From Mike Masnick at Techdirt:
Clear & Concise Explanation Of The Problem With Patents
from the more-voices dept
More and more people are adding their voices to the growing consensus around the massive harm that the patent system is doing to innovation within the tech industry. PC World’s Katherine Noyes has a great article that lays out a clear argument for why the patent system is making things worse for consumers. Here’s just a snippet, though the whole thing is worth reading:
5. Innovation Is Being Squelched
Software innovation depends heavily on the exchange and iterative development of new ideas, but such exchange is precisely what software patents are designed to prevent. Numerous patents have been granted that are excessively broad, too, making it virtually impossible to develop original software without fear of infringing.
6. Small Companies Are Being Shut Out
For all of the above reasons, you could be the most brilliant and creative software developer ever, but if you don’t have pockets deep enough to pay hefty licensing fees and start a patent war chest of your own the way Google is being forced to do, you are simply out of luck. End of story.

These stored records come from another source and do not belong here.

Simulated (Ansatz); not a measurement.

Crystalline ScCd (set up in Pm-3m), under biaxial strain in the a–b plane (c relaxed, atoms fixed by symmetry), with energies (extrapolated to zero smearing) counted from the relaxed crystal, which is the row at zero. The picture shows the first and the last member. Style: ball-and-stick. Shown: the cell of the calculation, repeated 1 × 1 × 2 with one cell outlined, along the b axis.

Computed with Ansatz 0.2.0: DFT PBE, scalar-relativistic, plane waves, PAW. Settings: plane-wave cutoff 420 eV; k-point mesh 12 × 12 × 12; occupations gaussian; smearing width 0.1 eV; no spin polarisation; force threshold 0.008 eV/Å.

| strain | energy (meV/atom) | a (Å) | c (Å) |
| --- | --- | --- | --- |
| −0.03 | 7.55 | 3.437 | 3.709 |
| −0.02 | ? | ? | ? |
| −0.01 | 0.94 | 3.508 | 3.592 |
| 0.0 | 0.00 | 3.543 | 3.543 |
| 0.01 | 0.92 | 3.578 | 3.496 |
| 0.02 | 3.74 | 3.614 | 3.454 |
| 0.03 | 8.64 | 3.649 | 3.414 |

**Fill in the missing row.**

7. Consumers Pay the Price
Small businesses suffer as a result, but ultimately the even bigger loser–as always–is the consumer. Under this system, control of ideas is falling into the hands of the companies that are big, fat and unable to innovate, simply because they have the money and no other easy way to earn more. That, in turn, means the little guys–the innovative ones–can’t bring to market the next big thing that could change consumers’ lives, at least not without a heavily inflated price.
It’s nice to see that more and more people are making it clear that this isn’t just some “fringe” opinion, but such feelings are extremely common among folks throughout the tech industry — supposedly the people patents are supposed to protect most. When those people hate and/or fear the patent system, clearly something’s wrong. So why is Congress’ only move to make the system worse?